One of the great problems facing any film maker is when it comes to simulating
amateur film shots - all over the place, wibbly-wobbly vision in extremis.
After years of training, study and practice, honing their skills to perfection,
creating such a shot is not so much an art, but an anti-art, that a professional
cameraman just can't do it.But director, Peter Greengrass, managed to find one who could, and boy, do I
wish he hadn't. It felt like the entire film was shot in shakey-vision,
mind-numbing
after just a few minutes, and both distracting and depressing as it carried on
for the near full two hours of the film. I don't know if the steadicam operators
had to have their ankles broken or their gonads clamped in a vice to maintain
such consistent mind bending chaos on screen, but they were two things which I
would have liked to have done to them if they had sat next to me in the theatre.
Whirl, whirl whirl. That about sums up this bareably watchable film which had
almost nothing by way of plot and was a poor following to the initial offering.
In all seriousness, the closing titles were the best part, superbly rendered by
the Kaleidoscope Film Group.
Okay there were a couple of good car chases ( and pretty much little else bar
the cops turning up just minutes after they are called, and just a minute too
late ), but by then shakey-cam fatigue had set in and and nothing was enough to
cause any stir of emotion. Hey; the guy's driven into a wall ! Who cares; f--k
it.
And that about sums up the entire movie, except for two plot holes which are
staggeringly large ... Firstly, when your girlfriend drowns, it's customary to
drag her to the surface and not push her off downstream ( unless you've got
some sort of sweepstake going with your mates ), and resuscitation and CPR is
much more effective on land than under-water. We all know, as we've seen it
enough times on screen, that the first thing a drowned person does when their
life is spectacularly saved is to cough, splutter and take a gasp of air. Under
water, that could be a mighty long scene. Of course doing the right thing
doesn't leave the ambiguity of death, so Bourne's girlfriend can't be
miraculously rescued in time to appear in the final part of the trilogy -
Bourne Complacency anyone ?
Then we come to mobile phones. If all it takes to tap into someone else's
conversation is a cloned SIM card, then there's something incredibly faulty
with whatever network Naples has installed. But it was a good reminder that
every budding super-agent should carry at least one SIM copier around in their
pocket.
All in all, "Supremacy" is a matter for the Trading Standards Officers;
it was useless. It lacked originality and it lacked momentum except for
the very worst vomit inducing kind. What a way for a director to ruin what
could have been a superb follow-up to Identity. Instead of edge of
the seat stuff, as we travel alongside Bourne while he tries to thread recovered
memories back together, we have acres of boredom filled with nauseating camera
work.
A terrible waste, and a terrible waste of good ticket money. I'd have had just
as much fun sticking a camcorder to my car's dash, driving around ploughed
fields for two hours and watching the entire video later.

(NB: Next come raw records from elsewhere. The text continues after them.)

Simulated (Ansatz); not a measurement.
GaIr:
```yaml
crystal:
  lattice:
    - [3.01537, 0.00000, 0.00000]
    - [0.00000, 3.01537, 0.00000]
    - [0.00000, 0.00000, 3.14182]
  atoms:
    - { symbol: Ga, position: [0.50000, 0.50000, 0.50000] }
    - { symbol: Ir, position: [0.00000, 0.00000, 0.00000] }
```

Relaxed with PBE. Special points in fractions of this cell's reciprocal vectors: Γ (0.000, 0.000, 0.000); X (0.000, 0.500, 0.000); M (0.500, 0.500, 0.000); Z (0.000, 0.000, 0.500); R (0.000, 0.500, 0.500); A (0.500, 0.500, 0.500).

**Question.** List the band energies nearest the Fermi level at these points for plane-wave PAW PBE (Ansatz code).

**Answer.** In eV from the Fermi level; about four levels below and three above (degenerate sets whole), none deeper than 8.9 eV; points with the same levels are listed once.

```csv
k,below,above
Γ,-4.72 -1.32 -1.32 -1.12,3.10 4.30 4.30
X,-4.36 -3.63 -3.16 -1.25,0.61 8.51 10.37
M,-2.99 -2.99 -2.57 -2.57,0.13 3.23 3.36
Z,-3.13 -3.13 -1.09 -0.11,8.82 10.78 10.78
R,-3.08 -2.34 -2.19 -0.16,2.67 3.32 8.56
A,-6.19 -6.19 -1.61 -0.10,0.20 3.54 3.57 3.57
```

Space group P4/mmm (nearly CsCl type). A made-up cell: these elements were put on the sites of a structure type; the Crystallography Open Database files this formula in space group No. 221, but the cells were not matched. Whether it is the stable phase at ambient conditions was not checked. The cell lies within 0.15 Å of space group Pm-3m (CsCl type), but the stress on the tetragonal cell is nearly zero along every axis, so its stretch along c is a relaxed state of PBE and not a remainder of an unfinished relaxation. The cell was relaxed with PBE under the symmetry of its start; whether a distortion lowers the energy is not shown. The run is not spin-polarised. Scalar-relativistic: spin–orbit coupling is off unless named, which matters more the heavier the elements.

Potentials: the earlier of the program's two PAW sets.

I'll admit that my end titles wouldn't have been as good. But who cares; f--k
it.
Bourne Again
There were three books in the series written by Robert Ludlum, and here's a
brief guide to what I expect to see in the final offering ...
Bourne, discovering his true identity and place of birth, returns to the town
where he was raised in the hope of finally putting all the pieces of his
shattered memory back together.
Unfortunately he falls foul of the local police chief who takes a dislike to
him. Caught unaware, Bourne is placed under arrest and taken back to the local
police station, but he makes a break for it, causing mayhem in the process.
As the police set off to recapture their man, Bourne goes 'native' and takes out
his pursuers one by one, eventually returning to the police station to take on
the police chief and the whole might of the US military who have been called in
to calm things down.
As the situation spirals out of control, his old operational handler is brought
back in and talks Bourne into putting down his weapons and coming back into the
fold of the intelligence community.
To avoid any confusion with any other film plot, Bourne steps into a fast car,
with a blanket thrown over his shoulder, and as he is driven off into the
distance to a thundering soundtrack, the camera pans and zooms in on
him ( shakily ) as he raises his hand through the car's window, and cries,
"Soylent Green is people ! It's made from people !".